By: Bekki Davis
Hello All!
Today we had a really great lesson about Nicaraguan economics and how American policies affect the economy of developing countries like Nicaragua. It was a lot to take in and it is a very complicated topic, but I learned a lot and feel like the team and I have a much better understanding of it all. I am going to try and give you the entire cliff notes version here in the blog. Feel free to ask questions in the comments!
Nicaragua has faced wars, revolutions, and natural disasters as well as corrupts government officials, who embezzled the aid given to them to rebuild after these events. Once the corrupt officials (like the So mozas) were out of office, the country had very little money to rebuild.
Nicaragua borrowed money from the World Bank to revitalize their economy but when the global debt crisis hit in the 1980’s the bank wanted the money back, which Nicaragua was not able to pay back. The country sought another loan to pay off the first one. But when a lending institute sees a person trying to pay debt off with debt they often decide the person is too big of a risk to lend money to or charge them exorbitant interest rates, which further disables them from paying back their debt. The same thing happened here to Nicaragua.
At this point the International Monetary Fund (IMF) came to the “rescue”. The IMF receives its money from different countries that make annual contributions. The more money you give the more say you have in how the money is doled out. The veto percentage required is 15%, and the US currently gives 17% of the annual budget. Translation – IMF policies are American policies and the US will always give enough to maintain veto power.
In theory this would not be so bad, if the policies in place were not so harmful to the countries involved. In order to get the money from the IMF Nicaragua had to agree to do things such as privatize state companies (i.e. telecommunications, electricity, etc). The income generated from this privatization was meant to go back to paying the debt to the IMF.
The problem is – outside investors took advantage of Nicaragua’s economic downfall. For example Nicaragua’s electric company was state owned and Nicaragua valued it at $400 million, the company who was interested in it valued it at $250 million and ultimately paid $115 million for the company and if Nicaragua wanted to buy it back in the future, Union Fenosa (the purchasing company) put in a clause that they would have to pay double the purchasing price. This was done as a way to protect the company’s investment.
While that makes sense to me and seems like a smart business move on the part of Union Femora, the immoral issue to me is the fact that the company is charging much more money than the state did for energy (prices went up 300%) and the customers often face blackouts and other issues.

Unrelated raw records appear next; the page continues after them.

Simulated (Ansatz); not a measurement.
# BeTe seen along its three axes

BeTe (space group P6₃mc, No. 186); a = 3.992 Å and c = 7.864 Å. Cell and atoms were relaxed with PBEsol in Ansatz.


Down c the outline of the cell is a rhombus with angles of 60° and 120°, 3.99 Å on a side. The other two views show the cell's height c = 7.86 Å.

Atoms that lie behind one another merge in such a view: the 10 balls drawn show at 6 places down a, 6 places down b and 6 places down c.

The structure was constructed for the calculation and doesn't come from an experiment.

Currently Nicaragua pays 30% of its gross domestic product back to the IMF every year. The IMF also has a say in how the country spends its domestic budget as well. This means that money that would normally be spent on education, health care, poverty reduction, and development, is now being spent on debt payment
This debt repayment schedule is choking a country, which wants to thrive, and furthering systems of oppression. Poor health care means unhealthy children and lower life expectancy for the people, lack of education means being sentenced to ignorance and poverty, and lack of development means the country is not able to neither create stabilization and attack foreign investors nor gain a fair deal from the investors.
While I don’t think canceling Nica’s debt completely will ever happen, I do think we need to work towards creating a humane repayment program which does not further abuse a people who have already been so taken of and continues to prevent them from thriving and living with their heads held high rather than in the bondage of extreme debt and poverty.